SUMMARY OF THE INVENTION
In one aspect of the invention, a method for creating a simulated solution
gas curve for oil produced from a crude oil well is provided, said well
having a tubing string extending through the casing string of a wellbore
and forming an annular space therebetween, said tubing having a bore for
delivering pumped crude oil to the surface at a known oil production rate,
the oil being produced from a subterranean reservoir initially at the
crude oil's bubble-point or higher pressure, any gas within the annular
space being produced, the method comprising:
obtaining the bubble-point of the crude oil;
determining the gas flow rate produced from the annular space;
determining the flowing bottom hole pressure of the well;
normalizing the annular space gas flow rate by dividing by the oil
production rate;
comparing the normalized annular gas rate to the reduction in pressure from
the bubble-point pressure to the flowing bottom hole pressure as
representing a linear relationship of the quantity of solution gas
released from the produced oil as its pressure is reduced; and
creating a simulated solution gas curve representing the gas-oil ratio of
solution gas contained in the oil at any pressure by forcing the
intersection of said linear relationship through the conditions at zero
solution gas remaining to be released from the oil at zero pressure.

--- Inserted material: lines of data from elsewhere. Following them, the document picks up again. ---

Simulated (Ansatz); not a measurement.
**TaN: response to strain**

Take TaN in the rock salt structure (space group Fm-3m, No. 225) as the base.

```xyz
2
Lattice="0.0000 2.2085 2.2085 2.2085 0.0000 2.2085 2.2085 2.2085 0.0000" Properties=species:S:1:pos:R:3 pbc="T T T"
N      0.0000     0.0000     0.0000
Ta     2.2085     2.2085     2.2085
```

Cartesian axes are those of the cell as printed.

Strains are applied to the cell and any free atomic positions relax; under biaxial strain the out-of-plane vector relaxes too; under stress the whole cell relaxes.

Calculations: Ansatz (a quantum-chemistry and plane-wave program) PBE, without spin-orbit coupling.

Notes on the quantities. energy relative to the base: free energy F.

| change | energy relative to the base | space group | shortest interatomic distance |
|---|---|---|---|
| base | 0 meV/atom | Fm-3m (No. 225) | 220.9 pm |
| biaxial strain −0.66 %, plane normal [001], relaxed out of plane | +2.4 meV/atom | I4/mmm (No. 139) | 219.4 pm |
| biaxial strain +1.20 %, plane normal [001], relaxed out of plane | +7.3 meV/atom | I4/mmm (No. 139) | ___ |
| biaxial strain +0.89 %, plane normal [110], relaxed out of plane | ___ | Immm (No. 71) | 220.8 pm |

The simulated solution gas curve enables ready determination of the total
gas flow from the tubing string in the well as being the solution gas
released between the bubble point and zero gauge pressure at the surface,
where atmospheric pressure equals zero gauge pressure.
In another aspect of the invention, should the total gas rate already be
known, the linear relationship of the solution gas curve as a function of
pressure is readily simulated from the two points now available, that
being the total gas rate, normalized for oil production, at the bubble
point pressure and the origin at zero solution gas and zero pressure.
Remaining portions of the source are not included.